Obama faces pressure to confront China on human rights and religious freedom

US President Obama has been pressed to discuss human rights with the Chinese President this week, according to China Aid.


In a letter, former Republican presidential candidate Marco Rubio and US Representative Chris Smith , who co-chair the Congressional-Executive Commission on China (CECC), urged Obama to address China's "severe erosion" of human rights and rule of law.

He is due to speak with Chinese President Xi Jinping in a meeting while at the Nuclear Security Summit this week.

Rubio and Smith described the situation in China regarding the suppression of human rights as "broader in scope than any other period documented since the Commission started issuing Annual Reports in 2002".

They brought to attention the recent trend of "televised, presumably coerced 'confessions' on state television" as one example.

Highlighting that it is "in direct violation of Chinese law and international human rights norms", they also cited the "public humiliation" of Hong Kong bookseller Gui Minhai and rights lawyer Huang Liqun.

The letter also highlights the ongoing persecution of religious leaders and other civil society actors, including lawyers and legal advocates.

Rubio and Smith urge Obama to have a "full and frank discussion" with President Xi.
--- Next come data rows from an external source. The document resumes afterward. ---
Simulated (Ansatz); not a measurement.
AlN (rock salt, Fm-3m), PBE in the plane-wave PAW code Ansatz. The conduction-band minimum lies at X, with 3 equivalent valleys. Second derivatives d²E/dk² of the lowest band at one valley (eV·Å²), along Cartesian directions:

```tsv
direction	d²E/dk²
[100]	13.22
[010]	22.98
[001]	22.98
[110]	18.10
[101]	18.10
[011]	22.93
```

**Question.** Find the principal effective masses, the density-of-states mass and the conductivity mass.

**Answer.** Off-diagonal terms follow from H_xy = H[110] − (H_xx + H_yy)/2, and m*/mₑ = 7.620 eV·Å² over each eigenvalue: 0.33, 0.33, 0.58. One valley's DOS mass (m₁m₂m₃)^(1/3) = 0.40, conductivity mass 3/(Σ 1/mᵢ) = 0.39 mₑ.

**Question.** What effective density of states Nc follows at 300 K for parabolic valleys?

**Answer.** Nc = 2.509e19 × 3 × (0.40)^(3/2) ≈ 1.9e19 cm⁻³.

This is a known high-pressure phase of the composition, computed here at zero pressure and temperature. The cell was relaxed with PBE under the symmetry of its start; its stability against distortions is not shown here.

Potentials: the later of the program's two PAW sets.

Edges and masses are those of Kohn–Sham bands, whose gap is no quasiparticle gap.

During a press conference entitled "Sidelining human rights: A strategic mistake the US cannot afford to make", Smith commented on the importance of raising human rights.

The Church in China is under pressure in some areas, particularly in Zhejiang Province where churches have been demolished, crosses torn down and pastors and lawyers imprisoned. Elsewhere it is allowed to flourish relatively unhindered.